Pressed on how precisely she has approached her work since luxury spending took a nosedive, McCartney explained she sees every garment individually, rather than as an outfit, and therefore stays detail oriented. “I’m also very aware that I work for the customer, and I think that’s very important at times like this, to not try to elevate yourself above the person who’s going to pay your wage,” she said. “I think that I’m the customer, and I really admire people who go out and earn money and part with their own hard-earned money for our products.”

 

Despite her intensely private persona, the designer — who has three children with her husband, entrepreneur Alasdhair Willis — veered away from business talk at times. Her kids, she pointed out, were a primary reason in deciding to collaborate with Gap on her recent babyGap and GapKids lines: “I just couldn’t buy anymore kids’ clothes, to be honest. I couldn’t be bothered.”

 

As for social media, McCartney noted her company participates in it, but she views it as “fluff. It’s not our bread and butter.” The designer has little time: “I have a lot going on.…I also think there’s merit to some things being left to the imagination.” 

 

McCartney also admitted that only recently has she felt entirely comfortable with her career choice — “I was a bit embarrassed by the word ‘fashion’” — and that part of her adjustment has been dependent on sticking to her ideological as well as aesthetic guns. “I’m one of the school of designers that tries to do timeless pieces, pieces that will stay with you forever. It’s important to have things that you can fall back on in your wardrobe,” she said. Perhaps recognizing her designs have at times hewed to a more experimental customer as well, McCartney added: “It’s important to be ridiculous in fashion occasionally.”

 

Yet it is her commitment to “responsible luxury” — which McCartney said grew out of the way her parents, Sir Paul McCartney and the late Linda McCartney, raised her, on a rural farm in England — that has proven to be the biggest challenge in her work. Prior to joining Gucci Group in 2001, McCartney said she was approached by Tom Ford, then the company’s creative director, who was interested in McCartney becoming part of the company.

“I said, ‘Great. OK.’ I was really into it. He said, ‘We’re not going to do fur for you, Stella; we’re gonna give up fur,’ and I thought, that’s amazing. And I told him, ‘Well, you do know I don’t do leather, either,’ and his face just went white and his jaw dropped to the ground.”

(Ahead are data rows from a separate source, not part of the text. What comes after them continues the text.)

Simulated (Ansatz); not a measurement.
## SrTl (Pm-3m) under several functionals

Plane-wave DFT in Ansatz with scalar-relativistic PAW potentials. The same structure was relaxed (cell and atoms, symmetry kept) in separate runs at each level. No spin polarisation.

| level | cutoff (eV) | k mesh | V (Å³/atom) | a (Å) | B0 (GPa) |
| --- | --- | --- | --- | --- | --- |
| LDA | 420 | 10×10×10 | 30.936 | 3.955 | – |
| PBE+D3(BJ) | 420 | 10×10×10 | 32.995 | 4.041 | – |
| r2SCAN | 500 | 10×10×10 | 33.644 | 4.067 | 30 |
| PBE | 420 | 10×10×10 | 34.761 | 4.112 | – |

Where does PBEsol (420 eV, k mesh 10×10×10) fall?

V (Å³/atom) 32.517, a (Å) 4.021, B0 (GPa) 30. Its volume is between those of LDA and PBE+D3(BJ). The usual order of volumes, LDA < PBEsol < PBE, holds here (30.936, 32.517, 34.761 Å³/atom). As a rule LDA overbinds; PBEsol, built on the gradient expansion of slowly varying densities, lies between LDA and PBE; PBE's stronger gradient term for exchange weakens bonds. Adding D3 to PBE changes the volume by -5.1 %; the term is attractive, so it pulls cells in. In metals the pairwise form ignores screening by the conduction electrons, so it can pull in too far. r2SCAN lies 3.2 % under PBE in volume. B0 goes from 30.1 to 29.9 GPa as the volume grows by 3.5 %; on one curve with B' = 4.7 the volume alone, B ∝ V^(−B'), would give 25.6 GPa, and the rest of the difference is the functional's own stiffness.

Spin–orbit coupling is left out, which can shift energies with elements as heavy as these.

Nonetheless, Gucci Group approached her later and asked to invest in her company, and she now jointly owns it with Gucci. Still, McCartney said her standards have resulted in financial roadblocks. “I’m working with Italian factories that have been doing leather for years,” she said (those factory owners think she’s “less crazy” given her sell-through rate, McCartney noted dryly). “It costs us up to 70 percent more to make a pair of shoes than any other brand — we take that on the chin; we don’t mark it up for the customer. Coming into the States, we have nearly a 30 percent import duty for nonleather goods, which I think of as kind of medieval.”  She added that about 50 million animals are killed each year to produce leather handbags and shoes, “which I’m sure nobody in this room wants to hear, but it’s kind of a fact.”

Given her well-known stance on the practice of using animals in fashion, McCartney said she remains committed to the expectations of Gucci Group — namely, creating luxury goods. “If my job first and foremost is to create luxurious, desirable, gorgeous items, and that is my job, and if that piece has to be sacrificed so much to the extent that it is no longer luxurious and desirable, then I will make the decision to probably not go with the organic fabric,” she said.

And though McCartney declined to suggest leather be abolished from fashion — “That would be a ridiculous thing to say!” — she noted the slow move toward sustainable practices has frustrated her (she said even her London offices are solar- and wind-powered). “That’s what I mean when the fashion industry can be a little unfashionable at times,” the designer added. “All other industries are having to think about how to push themselves.”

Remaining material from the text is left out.